Meet the bookseller with Emma Clarke
In this Meet the Bookseller column we chat with Emma Clarke, one of our excellent St Kilda booksellers! We talk about everything from the favourite part of the job to the ideal fictional world to be trapped within.
Emma is also the new host of our weekly Readings St Kilda storytimes that take place every Saturday at 2pm.
What is your favourite part of your job?
There are a lot of things I love about my job. My favourite … probably helping kids find books they’re excited about and giving them stickers (stickers are just cool). There’s something extraordinary about being a part of developing a love for reading with kids. Even if it’s a small part of their journey.
What is the hardest question a customer has asked you in the bookshop?
Can you find me an easy-read fiction book where nothing bad or sad happens for my (insert friend or family member here)? It’s so hard, and it often comes up (fair enough)! Even now, I struggle to think of one! It’s also hard because where’s the line for ‘bad’? I don’t know! Ah! Someone help me!
Describe your taste in books.
Anything that really uses the landscape as a character/central element is something I’m interested in. Reading Ursula K. Le Guin as a young teen really pushed me in that direction and I haven’t looked back. Also, a book with a non-human as the primary focus! I find writing about them fascinating, trying to understand and empathise with creatures you can never really know? Sign me up! What a creative feat.
Tell us about an Australian book that made a significant impact on you. Tell us about a book that changed the way you think.
Only the Animals by Ceridwen Dovey. Not only did it make me cry on the tram on my most recent re-read (look, I’m an easy crier!) but when I read it as a teenager, it broke down my understanding of what an animal is. I hadn’t read anything like it at the time. It was completely revolutionary for me.
If you were cursed to be trapped inside the world of a book, which one would you pick – and why?
Lordy! Alright. I assume I can pick a region in a world? I think I’d want to live in The Shire, Middle Earth. I know! But I miss living on my parents’ farm and the outfits that the hobbits wear are really sweet. I feel like I just want to lounge around in rolling fields, garden, host small dinner parties with sherry and have many breakfasts (the best meal). But I’d want to be a mischievous hobbit, not one of those stuffy Proudfoots!
What’s the best book you’ve read lately and why?

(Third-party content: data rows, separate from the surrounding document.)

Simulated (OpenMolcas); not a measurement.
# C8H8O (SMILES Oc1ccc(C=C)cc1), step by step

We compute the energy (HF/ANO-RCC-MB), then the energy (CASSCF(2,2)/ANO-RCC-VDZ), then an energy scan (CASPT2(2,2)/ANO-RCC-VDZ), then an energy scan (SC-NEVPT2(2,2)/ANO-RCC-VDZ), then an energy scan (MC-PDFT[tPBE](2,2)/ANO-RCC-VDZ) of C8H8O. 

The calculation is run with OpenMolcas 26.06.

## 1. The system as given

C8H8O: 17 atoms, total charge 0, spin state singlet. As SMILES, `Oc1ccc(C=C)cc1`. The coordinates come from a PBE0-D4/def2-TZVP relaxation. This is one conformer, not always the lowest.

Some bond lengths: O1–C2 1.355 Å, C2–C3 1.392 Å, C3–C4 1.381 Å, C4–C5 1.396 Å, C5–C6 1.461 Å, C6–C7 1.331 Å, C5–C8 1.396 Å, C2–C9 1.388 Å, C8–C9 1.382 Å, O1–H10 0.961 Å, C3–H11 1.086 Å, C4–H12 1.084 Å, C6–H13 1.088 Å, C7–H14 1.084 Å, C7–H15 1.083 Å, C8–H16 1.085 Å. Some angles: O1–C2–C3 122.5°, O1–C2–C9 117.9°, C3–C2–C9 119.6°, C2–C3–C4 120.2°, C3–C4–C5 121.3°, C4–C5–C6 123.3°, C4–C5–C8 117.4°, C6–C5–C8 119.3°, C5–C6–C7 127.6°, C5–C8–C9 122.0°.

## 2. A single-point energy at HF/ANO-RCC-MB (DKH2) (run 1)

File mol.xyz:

Autobiography of Red by Anne Carson. I haven’t even finished it, but I’m entirely enchanted and a bit sad that it’s nearly over. It’s hard to put into words why it’s so good but I think it’s how close to the bone Carson cuts with the mundane. Why is there a fruit bowl that has never had fruit in it before? How does it feel being completely void of purpose? Stuff like that is peppered throughout the book. It’s just a witty, passionate mutt of a romance. I love it.
What books are sitting on your bedside table right now?
For some reason, I’ve always been anti-bedside table, so I’ve got books … on my floor, which now thinking about it seems impractical. I’m going to trip over them one day and I’ll have only myself to blame. Anyway, I’ve got: Animal Dreams by David Brooks, Dark Ecology by Timothy Morton, Staying with the Trouble by Donna Haraway (so much theory!) and Plainwater by Anne Carson. All of these are books I ‘jump’ in and out of often. Reading them in one go would be a crime of passion that I don’t want to engage in. What if I don’t absorb them properly?!